Lectures on the Philosophy of ReligionG.W.F. Hegel

About Lectures on the Philosophy of Religion

Hegel lectured on the philosophy of religion four times at Berlin between 1821 and 1831. Like the aesthetics lectures, these were published posthumously from student transcripts, and the different versions show a thinker revising his system under pressure.

The structure follows a dialectical progression through the forms of religion. Hegel begins with the concept of religion itself: the relation of finite spirit to the absolute. He then traces determinate religion through its historical shapes, from the religions of nature (Chinese, Indian, Egyptian) through the religions of spiritual individuality (Jewish, Greek, Roman), arriving at the "consummate religion," Christianity. Christianity, for Hegel, is not simply one religion among many. It is the religion in which the content of the absolute is fully revealed: God becomes human, dies, and is taken up into the community of Spirit. The Trinity is not a mystery to be accepted on faith but a speculative truth to be comprehended.
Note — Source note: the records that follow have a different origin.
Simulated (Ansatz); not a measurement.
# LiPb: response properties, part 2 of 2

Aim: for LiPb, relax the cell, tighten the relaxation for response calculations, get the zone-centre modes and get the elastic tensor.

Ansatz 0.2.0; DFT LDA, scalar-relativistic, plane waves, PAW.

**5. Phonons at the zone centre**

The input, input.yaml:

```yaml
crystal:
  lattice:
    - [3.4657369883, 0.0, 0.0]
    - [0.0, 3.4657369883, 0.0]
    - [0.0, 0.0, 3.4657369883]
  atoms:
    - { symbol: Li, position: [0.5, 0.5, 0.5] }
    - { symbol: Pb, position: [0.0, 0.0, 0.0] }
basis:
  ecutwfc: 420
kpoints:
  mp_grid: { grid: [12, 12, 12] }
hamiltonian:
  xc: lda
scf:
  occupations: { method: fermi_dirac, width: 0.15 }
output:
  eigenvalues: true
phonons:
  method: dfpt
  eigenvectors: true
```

This is also what makes the lectures controversial. Hegel claims that philosophy grasps in conceptual form what religion presents in the mode of representation (Vorstellung). The content is the same; the form differs. Whether this elevates religion or dissolves it into philosophy was disputed among Hegel's students within a decade of his death, splitting them into right and left Hegelians, and the question has not been settled since.